The famous photo, the honest version
The image is one of the most reproduced in Sri Lankan tourism: a man perched on a wooden pole in the shallow water at sunset, fishing line in hand, the orange sky behind him. It is a beautiful photograph and it has a real history — stilt fishing genuinely was, and to a small extent still is, a unique technique practised on this stretch of the south coast and almost nowhere else in the world. But the version most travellers see today is more complicated than the postcard. We live a fifteen-minute drive away from the most photographed spots, so here is the honest version.
Stilt fishing developed on the south coast of Sri Lanka after the Second World War. Food was scarce, the lagoons and reefs were overcrowded with boats, and fishermen looked for unused water. They began driving wooden poles into the sand of the shallow coral shelf just offshore, climbing up, and casting lines for small reef fish — mackerel, herring, sardines. Each stilt was a private spot, passed down within families, defended quietly. It worked. For about thirty years it was a real way to feed a family along this coast.
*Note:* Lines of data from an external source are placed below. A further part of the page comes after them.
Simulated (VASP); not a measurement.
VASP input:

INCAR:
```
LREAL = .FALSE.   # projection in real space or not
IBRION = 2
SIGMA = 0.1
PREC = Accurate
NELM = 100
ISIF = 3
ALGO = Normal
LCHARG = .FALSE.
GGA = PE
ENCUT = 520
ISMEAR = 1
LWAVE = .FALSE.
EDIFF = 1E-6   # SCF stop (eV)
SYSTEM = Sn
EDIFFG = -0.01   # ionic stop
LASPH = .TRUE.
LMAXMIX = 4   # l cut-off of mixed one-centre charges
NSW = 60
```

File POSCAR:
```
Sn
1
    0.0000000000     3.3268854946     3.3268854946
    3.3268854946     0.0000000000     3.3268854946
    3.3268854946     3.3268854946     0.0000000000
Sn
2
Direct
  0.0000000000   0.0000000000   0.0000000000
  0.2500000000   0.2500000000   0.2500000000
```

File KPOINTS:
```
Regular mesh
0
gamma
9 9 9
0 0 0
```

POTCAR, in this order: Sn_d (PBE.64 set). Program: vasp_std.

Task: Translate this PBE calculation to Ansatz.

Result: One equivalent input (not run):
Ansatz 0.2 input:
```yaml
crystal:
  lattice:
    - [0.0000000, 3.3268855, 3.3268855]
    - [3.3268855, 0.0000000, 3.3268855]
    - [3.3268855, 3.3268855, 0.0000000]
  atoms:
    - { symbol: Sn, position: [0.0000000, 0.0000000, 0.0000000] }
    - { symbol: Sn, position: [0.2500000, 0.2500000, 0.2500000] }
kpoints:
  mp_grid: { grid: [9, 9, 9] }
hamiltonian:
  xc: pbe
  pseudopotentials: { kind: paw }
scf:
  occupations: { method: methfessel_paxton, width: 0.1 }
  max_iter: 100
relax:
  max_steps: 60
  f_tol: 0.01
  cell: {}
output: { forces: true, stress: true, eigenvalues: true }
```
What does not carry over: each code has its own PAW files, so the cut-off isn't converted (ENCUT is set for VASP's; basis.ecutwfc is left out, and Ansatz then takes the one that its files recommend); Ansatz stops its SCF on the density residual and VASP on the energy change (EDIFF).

Two things changed it. The 2004 tsunami flattened the coral shelf and destroyed many of the original poles. And in the years that followed, tourism on the south coast grew, and a tourist with a camera willing to pay for a photograph became worth more than an afternoon of fishing. The combination changed what stilt fishing means here. Today, only a small handful of older men still genuinely fish from the poles. Most of the men you'll see climbing onto a stilt as a tour bus pulls up are doing it for the picture.
The stretch of road between Ahangama and Koggala has the most consistent presence of stilts. The most famous viewing point is along the beach near Kathaluwa and around the eastern edge of Koggala Lagoon. You'll know you've arrived because there is usually a small line of tuk-tuks parked on the shoulder, and a few men sitting in the shade behind the beach waiting to climb up when someone stops. Drive slowly along the coastal road during the right hour and you can't miss them.
The dilemma is real: if it is staged, is it ethical to pay for the photo? Our take, after years of seeing this play out, is yes — provided you're honest about what is happening. The men on the poles are local, they need the income, the technique is part of their cultural heritage, and the money you pay is going directly to a person rather than a tour company. What we'd avoid is the worst version of the interaction: arguing over the fee, photographing without paying after you've stopped, or pretending the picture is more "authentic" than it is. Pay the small fee, take the photograph you want, thank them, and go.
If you want to see something closer to the real practice, go at sunrise rather than sunset. The early hour has fewer tour groups, the light is just as good, and you sometimes find an older fisherman who was already out there on his pole before the photographers arrived. Those moments are rarer and worth the early start.
Combine it with a Galle day trip. On the way back from Galle in the late afternoon, ask your tuk-tuk or driver to stop along the coastal road near Koggala an hour before sunset. Spend twenty minutes, take the photograph, pay the small fee without haggling, and continue on to Casa Samaya for a sunset drink at Café Samaya. It costs you almost no time, the photo is genuinely beautiful, and the day feels complete.
Skip the organised "stilt fishermen tour" packages — they're just a tuk-tuk ride and a payment to the same fishermen, with a markup. Skip stopping at midday: the light is flat, the fishermen aren't on the poles, and you'll see exactly nothing. Skip aggressive bargaining over the photo fee — it sours the interaction for everyone, and the amount of money is small.
The technique is historically real and unique to this coast. What you see today is mostly staged for photographs, with a small number of older fishermen still practising it for real at dawn. Treat it as paid cultural performance and you won't be disappointed.
Along the coastal road between Ahangama and Koggala, 10 to 15 km west of Weligama. Kathaluwa and the area near Koggala Lagoon are the most reliable spots.
1,000 to 2,000 LKR per person (around $3 to $7). Pay it without hard negotiation. If you don't want to pay, photograph from a distance without stopping nearby.
Sunrise or the hour before sunset. Avoid midday — flat light, harsh sun, and the men aren't on the poles.
10 to 15 km west, roughly 15 to 25 minutes by tuk-tuk along the coastal road.
Don't build a whole day around the stilt fishermen — it is a fifteen-to-thirty-minute stop, not a half-day attraction. Combine it with something else: a day in Galle Fort, a sunset on the way home, or a slow morning ride along the coast that ends with breakfast back at Casa Samaya. That is the honest, useful way to see one of Sri Lanka's most photographed scenes.